Foreign Aid - Siobhan Baillie supports the 0.7% target, but is she right to?

By Jamie O’Dell

In Chancellor Rishi Sunak’s most recent spending review, the decision to cut the overseas aid budget by £4 billion has stood out for winning cross-party support amongst voters, with only 18% of the UK thinking that this reduction is the wrong call. 

This was the subject of discussion on BBC 2’s Politics Live show, which featured Stroud MP Siobhan Baillie. The discussion mirrored how conversations on ‘aid’ typically go: one side used the classic, but economically dishonest, household budget analogy by saying ‘you don’t borrow money to give to charity’ while the other argued that these are disadvantaged people we have a moral duty to help. 

This is indicative of the ways that we normally consider the concept of ‘foreign aid’ and how this ‘aid’ is undertaken. Take, for instance, the BBC reports on these cuts that featured pictures of air drops and crates of supplies behind their headlines. These are images that we all can understand and through which we learn about this, supposedly, one-way flow of resources.

Here, through what is called the ‘Media-Aid Complex’ we learn about and reinforce our ideas of the Global South (or “Third World’ to use a slightly more popular but problematic phrase) as an area of poverty and violence in need of intervention, and ‘repair’ through humanitarian aid dropped from cargo planes. This Media-Aid Complex has been driven by public fundraising campaigns that trip over themselves to push images of poverty in the Global South in order to raise more money for their organisation. 

If you’ve ever been told, or told someone, to finish your/their dinner and not waste food because somewhere there is a starving kid in Africa, you’ll understand the impact of these images upon everyday life and how we see poverty and starvation.
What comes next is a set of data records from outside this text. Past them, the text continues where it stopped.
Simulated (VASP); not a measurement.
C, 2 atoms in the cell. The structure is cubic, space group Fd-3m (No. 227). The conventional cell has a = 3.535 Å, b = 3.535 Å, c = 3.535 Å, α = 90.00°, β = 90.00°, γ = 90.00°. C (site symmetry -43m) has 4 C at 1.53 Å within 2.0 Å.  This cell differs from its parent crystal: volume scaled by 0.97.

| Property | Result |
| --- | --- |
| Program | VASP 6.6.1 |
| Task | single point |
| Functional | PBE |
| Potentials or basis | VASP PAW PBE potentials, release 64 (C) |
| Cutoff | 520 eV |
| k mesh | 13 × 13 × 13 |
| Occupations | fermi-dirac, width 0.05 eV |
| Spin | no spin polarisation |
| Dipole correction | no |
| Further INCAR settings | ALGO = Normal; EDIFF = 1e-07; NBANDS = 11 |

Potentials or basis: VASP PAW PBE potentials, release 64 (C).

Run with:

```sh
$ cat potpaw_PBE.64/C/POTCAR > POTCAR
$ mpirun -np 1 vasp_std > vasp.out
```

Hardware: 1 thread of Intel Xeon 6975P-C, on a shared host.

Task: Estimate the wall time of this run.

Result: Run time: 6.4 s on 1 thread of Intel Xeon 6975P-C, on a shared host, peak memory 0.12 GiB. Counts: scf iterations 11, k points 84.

Jacob Rees-Mogg’s recent declaration that UNICEF, the UN’s Children’s Emergency Fund, should be ‘ashamed of itself’ for its ‘political stunt’ in launching its first domestic emergency response in the UK in its 70-year history and stating that they should focus more on, for instance, Nigeria, demonstrates just how much poverty and ‘aid’ in our eyes is Africanised.

The actual facts of the matter, however, present a different story. According to Department for International Development (DFID) statistics for 2019, humanitarian aid – of which food aid is only a portion – made up only 15% of UK Official Development Assistance (ODA). Meanwhile, a total of 32.5% of the UK’s ODA went as contributions to the core budgets of multilateral institutions, such as the United Nations and its various agencies. 

Regarding tracking expenditure and ensuring each penny is accounted for, bilateral donors such as DFID are also well known for being strict on their audits and measurable indicators in order to track where their money goes and what supposed impact it has. 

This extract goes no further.